Chicken Scratch

Chicken Scratch , Painting
Chicken Scratch
"Chicken Scratch" is an acrylic on canvas abstract painting with chickens as the subtle subject matter. You don’t have to leave Brooklyn to find the heart of Robert Polito’s art—it’s right here, where he’s lived and worked his whole life. He’s a Renaissance man, a musician—composer, singer, guitarist—and a visual artist—abstract and representational. “I was born to be creative,” Polito says. “My passion is the creative process and the similarities and differences between art and music.”
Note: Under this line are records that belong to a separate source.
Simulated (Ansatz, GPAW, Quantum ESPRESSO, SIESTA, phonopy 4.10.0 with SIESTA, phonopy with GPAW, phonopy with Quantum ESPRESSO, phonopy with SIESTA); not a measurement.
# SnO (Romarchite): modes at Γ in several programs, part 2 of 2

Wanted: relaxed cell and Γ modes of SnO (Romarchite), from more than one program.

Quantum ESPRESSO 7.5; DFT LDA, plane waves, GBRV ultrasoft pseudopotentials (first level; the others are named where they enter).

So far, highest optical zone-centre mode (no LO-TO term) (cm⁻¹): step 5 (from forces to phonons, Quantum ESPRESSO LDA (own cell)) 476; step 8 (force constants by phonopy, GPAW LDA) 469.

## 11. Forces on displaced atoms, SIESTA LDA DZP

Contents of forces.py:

Improvisation is the key element of both disciplines. “When I paint,” Polito says, “I like it to be purely improvisational. So I pick a canvas, I use all different sizes from small to large, then I reach into my box of paint tubes and without looking, I arbitrarily pick out anything from 6 to 12 tubes. That becomes my palette. At that point, I just start painting without thinking about it too much.”

Being a lifelong musician, he says, the way he paints seems like jazz. “After the first few strokes, the painting kind of tells me what it wants to be and practically paints itself. I like to refer to my stuff as jazz on canvas. And just as a jazz musician tries to explore different avenues, I let the paintings happen, however they happen. If it’s pure abstract, that’s fine. and if there’s something representational about it, that’s fine too. No preconceived notions. Just my creative flow.”

Polito says that even as a small child, he knew he would spend his life in artistic endeavors. After a near fatal illness at the age of 8 (rheumatic fever), his father taught him to play guitar and piano. “My enduring love affair with music and the arts began.” When rock and roll came along, and with it, The Beatles, then Broadway, and hundreds of others inspired him to become a stage performer. “By the time I was 25, I was supporting myself and my young family through music, playing five to six nights a week.” He has performed on the East Coast for more than 40 years, now, and found intense enjoyment in entertaining people. “While I still compose and play gigs, playing music was not destined to be the only artistic journey for me.” He suffered progressive joint damage as a result of his bout with rheumatic fever, so playing instruments became more and more difficult. One day, by chance, a good friend handed him a brush, paints, and a canvas and told me, “Paint!" From that first instant he dipped a brush into paint and placed it on canvas, he knew he had found his second calling. “Every stroke I painted felt like I was playing my guitar. I was painting my music!” That was in 2010, and he’s been painting ever since.

Largely self-taught and instinctive at art making, Polito says he has
a natural ability to express emotion. His pictures are moody—sometimes bright, sometimes dark. “What I always hope for is that after the first few strokes, I just get into the zone. Tthe painting goes along without me thinking about it, and there’s a sense of manic creativity in my head.” Other times, he says, he is more deliberate and takes more time. “I have garnered a thorough knowledge of color and composition in the last several years, by experimenting. As a lifelong musician, I live in an aural world, and have translated the music in my head into vivid, bold, and unique visual art. The different styles I work in are a result of years of discovery and exploration of art and music. Both are life, love and magic to me,” he says.

“I set no limits for my work, and express myself freely, without restrictions, or preconceived notions of what is acceptable. It is my deepest wish to expose the light as well as the shadows, bring sound into the silence, silence into the noise, and insight into the struggles of life. My work is unique, provocative, and varied. I believe my bold style and intense use of color place me among the more interesting and even compelling artists working now.”